Skip to Content, Navigation, or Footer.
Thursday, Jan. 9
The Indiana Daily Student

arts

‘Downstairs Mixup’ shows sexual curiosity

Nine students have adopted the perspective of the opposite gender — at least when it comes to creating their art.

The Downstairs Mix-Up show featuring the work of Sculpture MFA students opens from 7:30 to 9:30 p.m. Friday. The exhibit will be located at the Fuller Projects inside McCalla School and is free and open to the public.

The students’ pieces embody the themes of gender and sexual curiosity and how these factors play a role in identity according to a press release. More specifically, they each created a self-portrait in the opposite gender.
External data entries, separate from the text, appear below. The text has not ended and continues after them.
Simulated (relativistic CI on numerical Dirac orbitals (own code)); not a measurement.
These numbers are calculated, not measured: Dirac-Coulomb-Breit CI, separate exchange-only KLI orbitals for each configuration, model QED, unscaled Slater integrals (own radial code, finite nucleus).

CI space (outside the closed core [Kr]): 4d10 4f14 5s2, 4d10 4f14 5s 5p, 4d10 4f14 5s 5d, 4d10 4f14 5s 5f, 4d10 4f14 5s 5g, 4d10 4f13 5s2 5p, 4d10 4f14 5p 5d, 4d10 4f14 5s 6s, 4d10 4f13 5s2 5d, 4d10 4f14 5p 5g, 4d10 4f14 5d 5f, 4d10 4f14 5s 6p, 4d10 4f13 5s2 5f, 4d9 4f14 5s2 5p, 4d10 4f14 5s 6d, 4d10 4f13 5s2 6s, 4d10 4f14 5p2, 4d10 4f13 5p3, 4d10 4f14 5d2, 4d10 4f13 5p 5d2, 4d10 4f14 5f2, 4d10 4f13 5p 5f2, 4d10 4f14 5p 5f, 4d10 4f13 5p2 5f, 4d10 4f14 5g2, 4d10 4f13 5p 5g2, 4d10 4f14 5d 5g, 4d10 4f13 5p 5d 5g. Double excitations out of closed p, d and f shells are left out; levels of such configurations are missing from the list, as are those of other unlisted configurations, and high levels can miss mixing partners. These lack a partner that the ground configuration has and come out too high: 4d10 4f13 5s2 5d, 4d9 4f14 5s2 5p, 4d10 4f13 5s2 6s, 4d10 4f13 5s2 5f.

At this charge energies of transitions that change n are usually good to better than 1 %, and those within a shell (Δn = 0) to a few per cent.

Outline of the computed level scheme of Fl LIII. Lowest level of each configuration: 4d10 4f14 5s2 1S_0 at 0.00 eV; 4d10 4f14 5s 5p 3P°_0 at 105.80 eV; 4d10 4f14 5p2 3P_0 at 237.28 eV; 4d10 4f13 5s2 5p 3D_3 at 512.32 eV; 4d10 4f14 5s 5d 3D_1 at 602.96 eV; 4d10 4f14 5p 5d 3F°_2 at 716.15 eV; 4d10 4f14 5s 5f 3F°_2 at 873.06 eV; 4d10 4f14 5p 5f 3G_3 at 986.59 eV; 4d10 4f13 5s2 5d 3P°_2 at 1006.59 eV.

Third year MFA student Matthew Meers said the diversity in interpretation is what will make the show exciting for viewers.

“It is up to the individual artist to determine whether this definition manifests itself as a literal sculpture of one’s hand, as a curated collection of objects that speak to one’s imagined ‘other’ gender identity or a performance piece, in which anything goes,” Meers said.

From wood to steel to stone and ceramic, Meers pointed out the variety of mediums utilized in the discipline.

“The language of sculpture has too many dialects to speak with one voice,” he said.
For second year graduate student in sculpture Suzanne Wyss, inspiration comes from the natural world.

“Nature is one of my main inspirations due to its intricate structures, intense layering and also growth by destruction,” she said.

The MFA work will be displayed along work from a professional. Scottish artist David Constable is the current artist-in-residence in the Program for International Visiting Artist-in-Residence and has been living in Collins Living-Learning Center since the beginning of the semester.

He will not be showing his usual paintings and drawings, however.

Constable’s pieces in the show are large-scale and intricate paper sculptures. Wyss marked it as a strange yet exciting pairing for the students. Meers said he admired the complexities of Constable’s pieces.

“His art is infused with various industrial tapes and plastic strips — things that are ‘artless’ — and arrives at a familiar pictorial space of his adopted home of West Virginia,” Meers said. “I find that his work becomes richer through investigation.”